MJoergen / C64MEGA65

Commodore 64 core for the MEGA65 based on the MiSTer FPGA C64 core
GNU General Public License v3.0
23 stars 4 forks source link

Graphics glitch (related to REU?): Attack of the PETSCII Robots #86

Open Schwefelholz opened 10 months ago

Schwefelholz commented 10 months ago

I guess I found a graphics glitch in C64MEGA65 V5.

Playing the REU version of David Murrays "Attack of the PETSCII Robots", sooner or later the vertical sliding doors evolve a graphics glitch. I was able to reproduce this with the provided D64 images as well as with the game being provided on physical 3.5" and physical 5.25" floppies.

On an Ultimate-64 I cannot reproduce the glitch, so I assume it is actually related to the C64MEGA65 core.

Unfortunately, I don't have any additional information to provide. If further information is needed, just let me know.

sy2002 commented 10 months ago

Thank you, @Schwefelholz for reporting this issue. Highly appreciated. For sure an interesting one, since it seems to be related to our simulation of the REU which indeed might not be 100% timing accurate given the HyperRAM's quirks. It will take us a while until we can start debugging this issue (probably not before next year) so I would like to preserve as much information as possible about it here in this issue so that as soon as we start looking into it, we have everything handy. So here are a few questions:

  1. You activated the "Simulate 1750 REU 512 KB" setting in the Help menu?

  2. When you used physical media, I assume you used the core's IEC capability and switched on "IEC: Use hardware port"?

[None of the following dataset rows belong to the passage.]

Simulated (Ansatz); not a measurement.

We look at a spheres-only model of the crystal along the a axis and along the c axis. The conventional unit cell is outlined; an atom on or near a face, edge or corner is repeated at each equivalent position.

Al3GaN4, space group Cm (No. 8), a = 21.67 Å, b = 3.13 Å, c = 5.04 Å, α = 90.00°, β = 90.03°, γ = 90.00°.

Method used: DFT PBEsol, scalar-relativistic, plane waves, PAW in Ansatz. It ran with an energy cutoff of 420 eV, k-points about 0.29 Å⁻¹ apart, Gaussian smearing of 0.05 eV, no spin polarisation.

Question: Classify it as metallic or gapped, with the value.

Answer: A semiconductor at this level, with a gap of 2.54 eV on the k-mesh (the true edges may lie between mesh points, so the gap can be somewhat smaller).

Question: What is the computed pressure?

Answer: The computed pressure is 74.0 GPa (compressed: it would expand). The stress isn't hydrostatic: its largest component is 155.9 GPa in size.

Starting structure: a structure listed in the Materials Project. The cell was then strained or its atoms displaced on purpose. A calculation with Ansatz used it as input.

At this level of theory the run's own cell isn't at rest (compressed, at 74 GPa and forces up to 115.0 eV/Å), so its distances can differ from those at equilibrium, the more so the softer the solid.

  3. Can you use your mobile phone to make a short video and upload it to this issue? (Or share a YouTube link that leads to the glitch?)

  4. Does the glitch only happen in the REU version / REU mode?

  5. Are other REU enabled games working for you, for example "Sonic the Hedgehog" and "Super Mario C64" in the respective REU mode of the game?

  6. We are aware that our REU/HyperRAM implementation leads to strange effects for some people while it does not for others. Just to double-check if you are affected by a glitch that might look unrelated but maybe is not (I am talking of this one here: https://github.com/MJoergen/C64MEGA65/issues/55): Can you please run the demo "Treu Love": https://csdb.dk/release/?id=144105 (make sure you use the file called TreuLove_ForReal1750Reu.d64)

  7. Do you by chance own a MiSTer or do you know anybody who owns a MiSTer and can you check (or make someone check) if the issue happens there, too?

sy2002 commented 10 months ago

@AmokPhaze101: Just to double-check if it is not an issue that happens on certain machines (due to HyperRAM tolerances etc.) while it does not on others: Can you try to reproduce on your MEGA65?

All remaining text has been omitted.